Toyota Commits to a Hydrogen Car for 2015


With the exception of a couple of high-profile prototype models from over the years, hydrogen fuel cell-powered vehicles have remained largely a pipe dream for mass-scale production for a couple of glaring reasons. One is that there is virtually no supporting infrastructure for hydrogen car refueling, coupled with limited interest in the vehicles until that first issue gets sorted out. Then, of course, there is the most obvious price problem: the cars aren’t cheap.

Nonetheless, Toyota spent a good deal of the latter part of 2013 defending its support of the hydrogen fuel-cell platform and has been parading its prototype — the FCV — around at trade shows and news conferences. Why the sudden rush of publicity? Because Toyota is intending to put the first mass-produced hydrogen-powered vehicle in showrooms in 2015. That’s next year, folks.

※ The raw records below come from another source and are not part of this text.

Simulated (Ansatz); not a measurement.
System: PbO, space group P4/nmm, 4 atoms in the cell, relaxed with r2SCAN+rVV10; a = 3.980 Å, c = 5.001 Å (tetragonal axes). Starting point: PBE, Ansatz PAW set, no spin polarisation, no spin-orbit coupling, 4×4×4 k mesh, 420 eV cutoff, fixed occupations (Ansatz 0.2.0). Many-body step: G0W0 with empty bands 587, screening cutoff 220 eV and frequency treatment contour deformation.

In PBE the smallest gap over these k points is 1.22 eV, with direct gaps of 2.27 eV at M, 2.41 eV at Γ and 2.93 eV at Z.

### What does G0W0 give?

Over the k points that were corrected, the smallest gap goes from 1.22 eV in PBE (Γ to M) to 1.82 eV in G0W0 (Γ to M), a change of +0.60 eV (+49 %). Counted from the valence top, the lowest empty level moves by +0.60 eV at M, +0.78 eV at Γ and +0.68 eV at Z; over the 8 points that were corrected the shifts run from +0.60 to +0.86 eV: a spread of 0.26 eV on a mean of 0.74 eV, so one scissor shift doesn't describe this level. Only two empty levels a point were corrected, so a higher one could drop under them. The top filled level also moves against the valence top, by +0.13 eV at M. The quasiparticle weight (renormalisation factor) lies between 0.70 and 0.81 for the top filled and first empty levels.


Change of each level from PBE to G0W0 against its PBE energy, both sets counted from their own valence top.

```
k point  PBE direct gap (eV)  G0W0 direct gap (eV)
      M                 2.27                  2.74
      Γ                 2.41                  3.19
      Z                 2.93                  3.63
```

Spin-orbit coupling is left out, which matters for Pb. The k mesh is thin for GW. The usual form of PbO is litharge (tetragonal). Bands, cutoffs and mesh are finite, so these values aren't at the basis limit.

Toyota’s latest venue for its FCV concept is the consumer electronics trade show, or CES, in Las Vegas. On paper, Toyota’s planned vehicle — which would presumably start production next year, as well — looks pretty good. A 300-mile range would put it at the top of the plug-in only vehicles available now, but unlike plug-in EVs, the hydrogen car can refuel in three to five minutes. That sounds well and good, but real-world feasibility is still an issue, since there’s no supporting hydrogen fuel network.


“We aren’t trying to reinvent the wheel, just everything necessary to make them turn,” said Bob Carter, the senior vice president of automotive operations for Toyota Motor Sales, at the opening of CES. “Fuel cell electric vehicles will be in our future sooner than many people believe, and in much greater numbers than anyone expected.”

Toyota is hoping to bank on the recent growth of battery-powered vehicles, whether they are hybrids, plug-in hybrids, or straight-up plug-in EVs. Nissan (NSANY.PK) moved 22,610 Leafs in 2013, more than twice as many as in 2012, when the company sold 9,819 Leafs in the U.S. Further, 2013  beat both 2012 and 2011 Leaf sales combined, which totaled 19,493.

Although the Chevrolet Volt sold fewer vehicles last year than it did in 2012, it still outsold the Leaf by 484 units. Overall, what this shows is that demand for powertrains alternative to the internal combustion engine is there, as long as it doesn’t come with a prohibitively expensive price tag for its segment.


This more than likely will be Toyota’s biggest challenge moving forward. If a company such as Tesla — a startup that sells less than 25,000 vehicles per year — can roll out its own nationwide network of supercharging stations for its own vehicles, a network of strategically placed hydrogen fuel stations shouldn’t be out of reach for a behemoth such as Toyota.

The vehicle that is ultimately released next year will be the cumulative result of work that Toyota has been carrying out since 2002. Not surprisingly, the initial launch of the car will be in California — already a mecca of green car tech, thanks to some more stringent emissions laws — specifically in Silicon Valley, Los Angeles, Orange County, and San Diego County.

“The focused distribution would allow Toyota to cover most of its buyers’ fueling needs with a total of 68 filling stations,” MotorAuthority reports. “Toyota estimates this setup could handle up to 10,000 fuel-cell vehicles.”